I was merely (re)stating an inherent advantage of a DD design with respect to its bearing, after all the OP has asked this.....
"I'd like to know your thoughts on the strengths and weaknesses of each drive system"
I did not say that overall DD is superior.
An inverted bearing is inherently more stable, on that I hope we agree?
My comment about the shaft finish is simply engineering 101. In the outside world it is common to not polish a sleeved oil lubricated bearing. This for the reason I raised. I know of one, possibly 2 TTs that use the non polished technique, both have well designed and engineered bearings. . These are the Final Audio Research and the big idler EMT. These TTs have very quiet bearings thru good engineering not bias
Sure you can remove horizontal pull on a BD bearing by having 180 degree opposed motors or an idler. That said, one would need to be very careful not to introduce noise into the platter from the second (or third) rotating element.

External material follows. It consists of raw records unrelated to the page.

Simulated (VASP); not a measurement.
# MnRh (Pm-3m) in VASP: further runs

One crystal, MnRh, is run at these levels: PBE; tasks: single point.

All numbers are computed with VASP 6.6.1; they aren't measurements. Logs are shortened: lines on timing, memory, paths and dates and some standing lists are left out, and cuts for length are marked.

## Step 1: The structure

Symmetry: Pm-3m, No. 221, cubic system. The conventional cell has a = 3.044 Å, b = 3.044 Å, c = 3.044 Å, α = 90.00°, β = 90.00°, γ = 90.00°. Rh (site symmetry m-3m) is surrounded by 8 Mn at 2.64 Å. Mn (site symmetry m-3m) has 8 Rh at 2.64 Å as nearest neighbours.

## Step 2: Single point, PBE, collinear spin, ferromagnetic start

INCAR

All TT drives have strengths and weaknesses, there is more than one path to enlightenment. On that we agree. I prefer DD, that is my opinion, others do not. I'm fine with that.
My experience is that it is by far the hardest to achieve good performance from a DD design. This because there is no filter between the drive and the platter. Any aberrations in the drive are exposed warts and all. This is particularly difficult if the designer chooses a high motor torque to platter inertia ratio. Difficult but not impossible.
In a synchronous motor the rotor lags behind the rotating field. This angle changes with changes in load There are subtle differences between motors, even with apparently the exact same build. This results in slight differences in this lag angle for a given load between (identical) motors
In a multi motor design, this means that one motor will be the master and the other(s) will slave this.
The master providing the bulk of the drive torque.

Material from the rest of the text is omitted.